Monday, Sep. 19, 1983
Brazil's Ordeal of Austerity
When Latin American leaders assembled in Caracas last week to discuss their debt problems, a conspicuous absentee was the Finance Minister for the biggest borrower of all. But Brazil's Ernane Galveas, who sent his deputy, had daunting problems at home. Brazil's new austerity measures, imposed in order to win needed loans from the International Monetary Fund and private banks, have aggravated the impact of recession and bad weather on the country's homeless and unemployed.
During the last month, Brazilians have been shocked by reports from the drought-stricken Northeast of starving families eating snakes, lizards and rats. "I have never seen the likes of this in my life," said Pontes Neto, a Red Cross official. "The children all have the same sickness, worms and chronic hunger." Shoeless looters roaming city streets have panicked retailers. All last week, heavy looting took place in Rio de Janeiro suburbs. In one wild afternoon, a mob of 400 sacked four grocery stores in the area, ripping down steel gratings and smashing windows. Says Security Guard Anzio Gomes Monteiro: "They seemed crazed, wanting to break everything, and said they were hungry and thirsty."

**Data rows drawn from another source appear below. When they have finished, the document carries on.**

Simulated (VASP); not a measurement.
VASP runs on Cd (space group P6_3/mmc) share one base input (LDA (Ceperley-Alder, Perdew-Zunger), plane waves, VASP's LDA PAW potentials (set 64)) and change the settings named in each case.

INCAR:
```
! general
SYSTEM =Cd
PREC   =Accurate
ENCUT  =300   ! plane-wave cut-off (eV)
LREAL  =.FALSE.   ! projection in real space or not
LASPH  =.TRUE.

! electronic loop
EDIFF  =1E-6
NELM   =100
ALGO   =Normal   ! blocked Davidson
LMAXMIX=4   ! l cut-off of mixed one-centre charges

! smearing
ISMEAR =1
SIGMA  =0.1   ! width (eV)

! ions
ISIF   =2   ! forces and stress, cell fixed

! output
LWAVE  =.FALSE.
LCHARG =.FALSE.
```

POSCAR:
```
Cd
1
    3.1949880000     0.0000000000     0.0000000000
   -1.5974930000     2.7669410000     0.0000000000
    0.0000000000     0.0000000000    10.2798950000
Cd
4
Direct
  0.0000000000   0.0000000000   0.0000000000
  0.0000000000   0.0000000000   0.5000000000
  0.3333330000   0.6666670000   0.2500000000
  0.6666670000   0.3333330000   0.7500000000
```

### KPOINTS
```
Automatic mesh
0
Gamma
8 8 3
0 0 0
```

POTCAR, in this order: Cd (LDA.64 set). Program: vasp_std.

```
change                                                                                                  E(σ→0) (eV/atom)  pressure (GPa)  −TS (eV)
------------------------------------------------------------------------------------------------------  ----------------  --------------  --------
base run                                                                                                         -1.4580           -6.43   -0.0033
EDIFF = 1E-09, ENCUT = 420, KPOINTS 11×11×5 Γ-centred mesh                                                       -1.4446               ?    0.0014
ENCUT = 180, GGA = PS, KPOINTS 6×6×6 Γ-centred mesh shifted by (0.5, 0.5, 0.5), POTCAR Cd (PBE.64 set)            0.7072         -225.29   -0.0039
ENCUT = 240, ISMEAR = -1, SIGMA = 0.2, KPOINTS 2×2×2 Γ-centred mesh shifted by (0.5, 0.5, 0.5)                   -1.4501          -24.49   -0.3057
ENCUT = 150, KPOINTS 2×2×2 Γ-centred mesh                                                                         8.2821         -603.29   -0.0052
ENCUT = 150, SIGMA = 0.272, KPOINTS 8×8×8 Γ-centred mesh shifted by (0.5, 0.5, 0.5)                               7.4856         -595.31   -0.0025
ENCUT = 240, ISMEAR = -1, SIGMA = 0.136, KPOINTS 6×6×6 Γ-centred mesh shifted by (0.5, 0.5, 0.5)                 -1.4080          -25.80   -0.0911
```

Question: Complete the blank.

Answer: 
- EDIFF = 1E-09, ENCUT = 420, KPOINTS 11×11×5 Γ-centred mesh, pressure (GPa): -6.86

The problems are compounded by the government's efforts to slow inflation, currently running at an annual rate of about 150%. In return for roughly $850 million in loans from the IMF and commercial banks, the administration of President Joao Figueiredo is pledging to trim inflation to 55% next year and cut to zero the rate of growth of its budget deficit, which last year totaled an estimated $50 billion.
But a growing number of Brazilians running the political gamut from far leftists to conservative industrialists believe the President's stringency could cause a domestic disaster. Two weeks ago, Central Bank Chief Carlos Langoni, who thinks the government's targets are unrealistic, quit in protest and was replaced by Affonso Celso Pastore. An ally of Planning Minister Antonio Delfim Netto, the country's economic boss, Pastore is likely to support the domestic clampdown. Pastore, 44, is a former state finance secretary and economics professor at the University of Sao Paulo.
With social unrest growing, the Brazilian Congress seems increasingly likely to reject a presidential decree that, beginning last month, limited cost-of-living wage hikes for all Brazilian workers to 80% of increases in the consumer price index. The IMF had demanded such action as a precondition for further loans. Without such a law, the battle against inflation seems doomed. So far this year the price of bread has gone up 85%, rice 151%, beans 369% and potatoes 498%. Indeed, it may take another Brazilian economic miracle like the one in the 1970s for the country to reduce inflation to the targets set out by the austerity program.